CDL H-Trust – JPM
Looking beyond 2010
• Reiterate Overweight rating and Dec-10 DDM based price target at S$2.10/unit. CDREIT has underperformed FTSE STI and S-REITs Index by 8.5% and 7.5% in the last month. The stock is currently trading at 5.8%/6.7% FY10E/FY11E dividend yield and 1.0x FY10E forecast book, a level that is attractive in our view. Our recent meeting with management has also assured us that hotels under its portfolio, Singapore hotels in particular, are benefiting from increasing global travel and visitor arrivals. The upcoming 2Q results to be announced in July and the wholesale contract renegotiation also in July would be the two near-term catalysts in our view.
• Beginning of the rate recovery cycle. Occupancy for Singapore hotels remained at 85% despite an 11% jump in room rates and the increase in supply in April, indicating strength in the sector thanks to strong visitor arrivals, amounting to 3.6million Jan to Apr. Management indicated that it will continue to push up room rates given stable occupancy seen for its Singapore hotels at above 80% level. Given relatively little supply to come onstream in 2011, we see potential upside risks to our 2011 DPU estimates. Every 10% increase in Singapore hotel’s RevPar would increase our estimates by 11%.

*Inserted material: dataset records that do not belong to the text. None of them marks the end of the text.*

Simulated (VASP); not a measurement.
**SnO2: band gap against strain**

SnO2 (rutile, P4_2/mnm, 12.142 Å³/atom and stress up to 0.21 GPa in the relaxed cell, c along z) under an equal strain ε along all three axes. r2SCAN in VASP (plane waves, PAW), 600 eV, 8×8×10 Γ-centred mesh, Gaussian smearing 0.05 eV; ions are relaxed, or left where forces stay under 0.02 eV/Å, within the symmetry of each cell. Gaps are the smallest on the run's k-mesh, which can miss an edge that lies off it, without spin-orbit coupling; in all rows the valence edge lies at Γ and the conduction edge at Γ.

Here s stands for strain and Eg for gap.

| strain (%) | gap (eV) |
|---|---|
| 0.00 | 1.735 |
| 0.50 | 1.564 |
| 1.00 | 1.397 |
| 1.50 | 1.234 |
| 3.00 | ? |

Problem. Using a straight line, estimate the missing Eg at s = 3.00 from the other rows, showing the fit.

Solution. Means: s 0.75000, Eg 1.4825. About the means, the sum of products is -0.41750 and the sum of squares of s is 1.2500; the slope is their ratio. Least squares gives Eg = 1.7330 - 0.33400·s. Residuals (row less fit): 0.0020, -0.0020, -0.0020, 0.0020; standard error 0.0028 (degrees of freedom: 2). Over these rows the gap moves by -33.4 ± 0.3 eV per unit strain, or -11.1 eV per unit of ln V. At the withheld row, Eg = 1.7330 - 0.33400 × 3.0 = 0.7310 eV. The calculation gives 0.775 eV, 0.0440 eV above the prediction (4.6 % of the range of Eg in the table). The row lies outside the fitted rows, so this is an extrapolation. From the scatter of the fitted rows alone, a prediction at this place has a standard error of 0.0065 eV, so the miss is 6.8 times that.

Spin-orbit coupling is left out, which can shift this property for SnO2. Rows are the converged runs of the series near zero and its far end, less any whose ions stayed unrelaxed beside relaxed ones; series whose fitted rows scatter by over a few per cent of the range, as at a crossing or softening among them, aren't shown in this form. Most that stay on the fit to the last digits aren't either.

• Accretive acquisitions are on the cards. Singapore and Japan would likely be the trust’s main target markets given the deal flow and the pricing. We see likely accretion of 2-4% to 2011E distributable income assuming a S$300million acquisition. The trust’s sponsor M&C currently owns Studio M Hotel in Singapore.
• Key investment risks: 100% of the trust’s debt is currently floating, any potential increase in interest rates would adversely impact CDREIT’s DPU. Gearing for the trust is currently at 30.7%. Potential acquisitions would likely require financing from equity fundraising in our view.